Google Base came out as a beta product, which is standard fare for Google. Surprisingly, Google Analytics didn't come out in beta. The thing is - it probably should have been released in beta. For the past week, the service has been getting absolutely hammered by users signing up and using it to track the usage of their sites. It's running at the moment on this site. Performance has improved over the past few days, and the statistics only lag by about 24 hours now, and the stats which I do have already are quite interesting. My main readership seems to be based around the Ryde/Eastwood area (discounting the hits from Heidelberg), and I've even had visitors from China, Japan and the west coast of the United States. I was really surprised to see a hit on my web page from Cupertino. Digging a bit deeper, it seems like the Jobsinator himself visited here (ok - I'm not sure if it was him, but it was someone from Apple). I've also received some strange hits from search engines. It turns out that my page is the third result when you search for "how to twirl pens", third hit for "roflburgers", and also somehow manages to be a search result for this post from 2004. It's all very fascinating stuff. You guys spend about 3:40 reading the main page each time you visit, and there was one poor sod who spent 23 minutes reading the archives from July 2004. Which is really a pretty sad indictment on people who read this (which totals 19 unique people for the past half week).
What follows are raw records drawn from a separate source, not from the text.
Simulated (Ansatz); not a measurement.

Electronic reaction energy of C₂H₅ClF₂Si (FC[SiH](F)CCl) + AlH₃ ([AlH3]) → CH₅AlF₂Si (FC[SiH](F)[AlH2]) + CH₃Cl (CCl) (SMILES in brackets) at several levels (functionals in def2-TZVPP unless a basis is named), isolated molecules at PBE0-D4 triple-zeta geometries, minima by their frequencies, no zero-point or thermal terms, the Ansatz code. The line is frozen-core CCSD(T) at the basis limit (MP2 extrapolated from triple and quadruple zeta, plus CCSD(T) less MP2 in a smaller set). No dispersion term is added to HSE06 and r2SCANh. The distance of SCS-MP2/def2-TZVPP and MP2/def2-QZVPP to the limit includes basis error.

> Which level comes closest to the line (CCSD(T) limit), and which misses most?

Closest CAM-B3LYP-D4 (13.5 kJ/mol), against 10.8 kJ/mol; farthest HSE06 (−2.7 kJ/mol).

I still don't have DSL. You might remember that I started going on about it back in July. I don't think that I am actually going to get it now. The phone line is actually hostile to getting DSL. Just this morning, the phone line blew up the second splitter I had ordered. I'm hoping now that I can get some contract-free DSL, or sign up for wireless internet access from someone. Now that it is getting really cold here, I don't really feel like jumping on a bus to get my broadband fix, and dialup is expensive and slow.

Bubbles. They're really cool.

10 comments

butercup 20/11/05 13:34 *

Neat! That bubble story is cooOOool! So I went to Google Analytics and you're right - they should have put it out in beta, because they're not accepting new sign-ups. Meh!

Speaking of humans doing the work, I signed up for Project Gutenberg proofreading which keeps me occupied while DTM racks up Amazon Cash on Mechanical Turk. Ain't boredband great ... :)

Anonymous 21/11/05 02:33 *

Google business plan:

Step 1: Develop successful search engine and revenue model.

Step 2: Develop random mishmash of other things.

Step 3: Profit!

Hiren Joshi 21/11/05 03:31 *

Step 2: Develop random mishmash of other things

Sounds suspiciously like another company that I know. Step 3 was conspicuously absent from the business plan.

Does Dan actually make any money from the Turk?

Anonymous 21/11/05 04:14 *

Firstly, the business you are thinking of never actually had a business plan. However, one was implied, and in this implied plan, Step 3 was certainly present. The rest of the plan followed a classical dot.com pattern:

Step 1: Invent ridiculous crap

Step 2: ???

Step 3: Profit!

butercup 21/11/05 18:49 *

DTM's pseudo-cash has reached the total of $4.79 in AmazonBucks. Allegedly these can be converted to RealBucks or used to purchase AmazonGoods, but what can ya get for $4.79??

- and if you could get it for $4.79 it would probably cost another $4.79 in postage. He'll have to proof another 200 photos. Sheesh!

Anonymous 22/11/05 13:29 *

One thing the Mechanical Turk seems to be good for is making me realise just how intensely ugly the United States is...or at least 'beautiful' California and Texas. It looks...third world.

Hiren Joshi 22/11/05 14:16 *

Here's what I don't understand. Who takes those pictures? Is it just some random person taking pictures of everything? Is it really that hard to take a single decent picture of your business before submitting it to Amazon?

Or is this something more insidious, like those Google vans which were driving around taking pictures for 3D mapping?

Maybe that's it - Amazon has driven around Texas and California taking pictures, and is now trying to correlate the pictures taken with the data from the white pages (or American equivalent).

It's obviously all planning for a terrorist attack. I mean think about it for a second - a Turk?! Aren't they those moooselim types?

Hiren Joshi 30/11/05 03:30 *

Actually, it turns out that the pictures from Amazon are for their Yellow Pages Blockview service - which you can see at this example.

butercup 5/1/06 22:09 *

HEEYYYY

The bubbles thing has gone COMMERCIAL !!!1!!~!!!

lolbiscuits.

Hiren Joshi 6/1/06 01:05 *

Neato - the website is down at the moment, but hopefully it won't be horrendously expensive.